Dynamic Host Configuration Protocol
Dynamic Host Configuration Protocol (DHCP) is a protocol used by networked devices (clients) to obtain the parameters necessary for operation in an Internet Protocol network. This protocol reduces system administration workload, allowing devices to be added to the network with little or no manual configuration.
Applicability
Dynamic Host Configuration Protocol is a way to manage network parameter assignment from a single DHCP server, or a group of DHCP servers arranged in a fault-tolerant manner. Even in small networks, Dynamic Host Configuration Protocol is useful because it can make it easy to add new machines to the local network.
DHCP is also recommended even in the case of servers whose addresses rarely change, so that if a server needs to be readdressed (RFC2071), changes can be made in as few places as possible. For devices such as routers and firewalls that should not use DHCP, it can be useful to put Trivial File Transfer Protocol (TFTP) or SSH servers on the same machine that runs DHCP, which also serves to centralize administration.
DHCP can be used to assign addresses directly to servers and desktop machines, and, through a Point-to-Point Protocol (PPP) proxy, to dialup and broadband on-demand hosts, as well as for residential Network address translation (NAT) gateways
History
DHCP emerged as a standard protocol in October 1993 as defined in RFC 1531, seceding the BOOTP protocol. The next update, RFC 2131 released in 1997 is the current DHCP definition. The latest proposed standard for DHCP over IPv6 (DHCPv6) can be found in RFC 3315
Basic protocol operation
The Dynamic Host Configuration Protocol (DHCP) automates the assignment of IP addresses, subnet masks, default gateway, and other IP parameters. [1]
When a DHCP-configured client (be it a computer or any other network-aware device) connects to a network, the DHCP client sends a broadcast query requesting necessary information from a DHCP server. The DHCP server manages a pool of IP addresses and information about client configuration parameters such as the default gateway, the domain name, the DNS servers, other servers such as time servers, and so forth. Upon receipt of a valid request the server will assign the computer an IP address, a lease (the length of time for which the allocation is valid), and other IP configuration parameters, such as the subnet mask and the default gateway. The query is typically initiated immediately after booting and must be completed before the client can initiate IP-based communication with other hosts.

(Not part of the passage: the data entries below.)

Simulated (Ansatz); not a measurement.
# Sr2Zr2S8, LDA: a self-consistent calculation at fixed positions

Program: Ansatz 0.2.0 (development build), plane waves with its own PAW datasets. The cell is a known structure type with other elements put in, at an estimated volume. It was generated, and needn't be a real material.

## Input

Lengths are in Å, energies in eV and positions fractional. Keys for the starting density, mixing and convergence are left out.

DHCP provides four modes for allocating IP addresses. The best-known mode is dynamic, in which the client is provided a "lease" on an IP address for a period of time. Depending on the stability of the network, this could range from hours (a wireless network at an airport) to months (for desktops in a wired lab). At any time before the lease expires, the DHCP client can request renewal of the lease on the current IP address. A properly-functioning client will use the renewal mechanism to maintain the same IP address throughout its connection to a single network, otherwise it may risk losing its lease while still connected, thus disrupting network connectivity while it renegotiates with the server for its original or a new IP address.
The other modes for allocation of IP addresses are automatic , in which the address is permanently assigned to a client, and manual, in which the address is selected by the client (manually by the user or any other means) and the DHCP protocol messages are used to inform the server that the address has been allocated.
The automatic and manual methods are generally used when finer-grained control over IP address is required (typical of tight firewall setups), although typically a firewall will allow access to the range of IP addresses that can be dynamically allocated by the DHCP server.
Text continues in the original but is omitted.